And I think you WILL leave the world with good grace, my friend - no worrying about that. 😉

(But no leaving with that grace for a loooonng time! 💜)

*hugs*

Ps- WHY do dachshunds wear their ears inside out? 😊

Edited at 2014-09-29 11:15 am (UTC)
That question wasn't answered, alas :) And thank you - no plans to go anywhere for a good long while! *hugs*
I'm disappointed I so narrowly missed the event! Having grown up in London, nowadays I like to keep it at arm's length. It's still there when I need it though, as I've discovered, sometimes getting there takes an hour too long. /-8

Factoid of the day: I went to Dulwich College. So, in his day, did Wodehouse. When he died, he bequeathed his entire study to the college and it was reinstated faithfully in a glass box in a corner of the Wodehouse Library. A side-effect of this is that when I read Wodehouse as a teenager, the copies I borrowed from the college library were especially venerable.

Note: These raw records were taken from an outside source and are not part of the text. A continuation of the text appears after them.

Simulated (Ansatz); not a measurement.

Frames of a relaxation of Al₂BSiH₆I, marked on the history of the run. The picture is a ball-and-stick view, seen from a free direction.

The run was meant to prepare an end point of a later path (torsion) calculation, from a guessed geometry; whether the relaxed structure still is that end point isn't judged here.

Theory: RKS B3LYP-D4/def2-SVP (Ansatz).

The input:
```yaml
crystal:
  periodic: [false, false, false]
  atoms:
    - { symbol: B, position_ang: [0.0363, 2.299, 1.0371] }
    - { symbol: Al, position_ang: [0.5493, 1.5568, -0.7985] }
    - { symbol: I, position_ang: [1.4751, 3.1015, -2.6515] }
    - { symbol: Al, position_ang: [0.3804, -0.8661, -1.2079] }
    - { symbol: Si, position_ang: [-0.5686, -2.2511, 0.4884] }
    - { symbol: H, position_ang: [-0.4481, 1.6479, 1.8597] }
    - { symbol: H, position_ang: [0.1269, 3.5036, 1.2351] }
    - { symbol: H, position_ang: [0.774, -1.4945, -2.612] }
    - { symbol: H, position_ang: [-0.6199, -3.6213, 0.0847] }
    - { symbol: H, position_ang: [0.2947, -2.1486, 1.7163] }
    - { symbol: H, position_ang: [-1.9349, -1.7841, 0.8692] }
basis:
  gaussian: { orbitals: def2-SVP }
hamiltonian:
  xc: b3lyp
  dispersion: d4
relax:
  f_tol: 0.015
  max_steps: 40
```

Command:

Douglas Adams was also a great Wodehouse fan, of course, and I think this is one of the things Douglas and Stephen bonded over. I'm never quite sure how much Dirk Gently might be based on Stephen. Though maybe also on Douglas himself.

Have you read any of Douglas's writings on the subject of Wodehouse? There's a book introduction reproduced in The Salmon of Doubt, but there are also other snippets here and there.
Ooh, only the Salmon of Doubt - I will seek out the rest! I knew about Dulwich College, mostly because I live up the road from it. Stephen told us that once when the cricket team had a particularly good season, Wodehouse sent them an enormous cheque and told them to go and have fun because he was so proud of them. I can believe it.
Lucky, lucky, lucky! So envious it hurts.

-TG
I thought of you! Wish you could have been there.